Susan Stringer. The Senegalese Novel By Women: Through Their Own Eyes. New York: Peter Lang, 1999. 201 pp. $69.95 (cloth), ISBN 978-0-8204-4568-7.
Reviewed by Lisa McNee (Queen's University, Canada )
Published on H-AfrLitCine (December, 2000)
This remarkable study of Senegalese women's fiction offers a much-needed introduction to this literature as well as thought-provoking critical analyses of both major and minor works. Moreover, Stringer's work offers a useful corrective to the notion that French Studies can simply assimilate Francophone Literature without considering the specific contexts and problems that belabor African novelists and their reading publics. She opens the study with an examination of the social, historical and cultural contexts relevant to the novels analyzed, and closes with a strong rejoinder that westerners should not impose the vagaries of western critical fashion on African literatures, but consider the novels as much as possible through Senegalese women's eyes. In other words, it is inappropriate to judge African fiction on the basis of western aesthetic standards alone, just as it is imperialistic to assume that African women will accept western feminism wholesale without modification. According to Stringer, "Whereas western feminism is attempting to create a feminist set of values, Senegalese women writers are trying to reconcile traditional moral values with freedom of choice" (155). All of her readers will benefit from her sensitive interpretations of these novels and of the problems that Senegalese women face.

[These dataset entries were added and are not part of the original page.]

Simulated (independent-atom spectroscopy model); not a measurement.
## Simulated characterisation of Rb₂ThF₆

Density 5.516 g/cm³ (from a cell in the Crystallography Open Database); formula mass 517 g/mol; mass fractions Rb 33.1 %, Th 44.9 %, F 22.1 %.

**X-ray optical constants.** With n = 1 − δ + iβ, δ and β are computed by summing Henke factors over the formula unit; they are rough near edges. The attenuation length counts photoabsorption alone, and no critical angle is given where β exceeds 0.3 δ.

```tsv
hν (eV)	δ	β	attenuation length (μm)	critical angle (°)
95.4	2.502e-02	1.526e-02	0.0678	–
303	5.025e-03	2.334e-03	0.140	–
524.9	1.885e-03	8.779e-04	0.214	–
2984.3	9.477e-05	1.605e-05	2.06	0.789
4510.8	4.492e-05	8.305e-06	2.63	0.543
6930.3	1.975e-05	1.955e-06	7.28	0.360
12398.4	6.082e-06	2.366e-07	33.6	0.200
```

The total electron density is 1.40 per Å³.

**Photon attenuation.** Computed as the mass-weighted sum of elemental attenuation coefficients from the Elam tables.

Stringer's study clearly breaks new ground, as it is the first study of francophone African women's writing to define its field in national terms. Although Dorothy Blair preceded Stringer with her Senegalese Literature: A Critical History (Boston: Twayne, 1984), and many other critics have produced francophone literary histories shaped by the political and cultural boundaries of the postcolonial state, Stringer is the first to focus on a body of women's literature in this manner. Since her focus is narrower, the literary landscape she paints arrests the attention in a way that sweeping overviews such as those by Blair or Ihechukwu Madubuike (The Senegalese Novel: A Sociological Study of the Impact of the Politics of Assimilation, Washington, DC: Three Continents Press, 1983) cannot. It complements those earlier works, but indicates new critical perspectives that shape our overall perception of Senegalese literature differently.
Women writers have a firm foothold in Senegal, and at least two novelists are widely considered to have produced novels that are part of the new francophone literary canon. Stringer devotes chapters to both of these women (Mariama Ba and Aminata Sow Fall). These are solid chapters, with few surprises. Nevertheless, some surprises do await the reader. For example, the chronological ordering of the chapters gives Nafissatou Diallo a pre-eminence that she never enjoyed until Stringer brought her to the attention of a wider critical audience. Admittedly, Diallo's oeuvre does not have the importance of works by Sow Fall and Ba; however, she is an important foremother, and we cannot understand the development of Senegalese women's fiction without her. The same is true of the lesser-known women Stringer discusses in a later chapter. Indeed, her remarkable prescience in underlining the importance of Ken Bugul at a time when few had even heard of her, should be applauded. Although the chronological structure that Stringer has chosen can help us to see Senegalese literature in fresh ways, as it does when it sharpens the reader's interest in Diallo, it also leads to a certain repetitiousness on the thematic level. Sometimes this is confusing, as it is difficult to see how these themes develop and change over time, for they are scattered throughout the study. Readers do benefit from a truly insightful reading of the issues and themes that are significant in Senegalese women writers' eyes. Unfortunately, insight sometimes falls short, as when Stringer writes about the "anonymity of oral literature" (23). A more current bibliography of the appropriate literature produced in the social sciences and especially in folkloristics would have led her to put this and similar comments on the editorial scrap-heap.
These are mere peccadilloes, however, in light of what this study of Senegalese women's fiction has to offer. The re-edition of this monograph testifies to the significance and originality of Stringer's scholarship. The Senegalese Novel By Women: Through Their Own Eyes not only foreshadowed many of the critical tendencies that have taken hold in the field since 1996, but has also held its ground as the strongest study available of African women's literature defined primarily through national identity. Without a doubt, readers interested in Senegalese women's fiction will turn to Stringer's study.
Copyright (c) 2000 by H-Net, all rights reserved. This work may be copied for non-profit educational use if proper credit is given to the author and the list. For other permission, please contact H-Net@h-net.msu.edu.
If there is additional discussion of this review, you may access it through the network, at: https://networks.h-net.org/h-afrlitcine.
Citation:
Lisa McNee. Review of Stringer, Susan, The Senegalese Novel By Women: Through Their Own Eyes.
H-AfrLitCine, H-Net Reviews.
December, 2000.
URL: http://www.h-net.org/reviews/showrev.php?id=4735
Copyright © 2000 by H-Net, all rights reserved. H-Net permits the redistribution and reprinting of this work for nonprofit, educational purposes, with full and accurate attribution to the author, web location, date of publication, originating list, and H-Net: Humanities & Social Sciences Online. For any other proposed use, contact the Reviews editorial staff at hbooks@mail.h-net.org.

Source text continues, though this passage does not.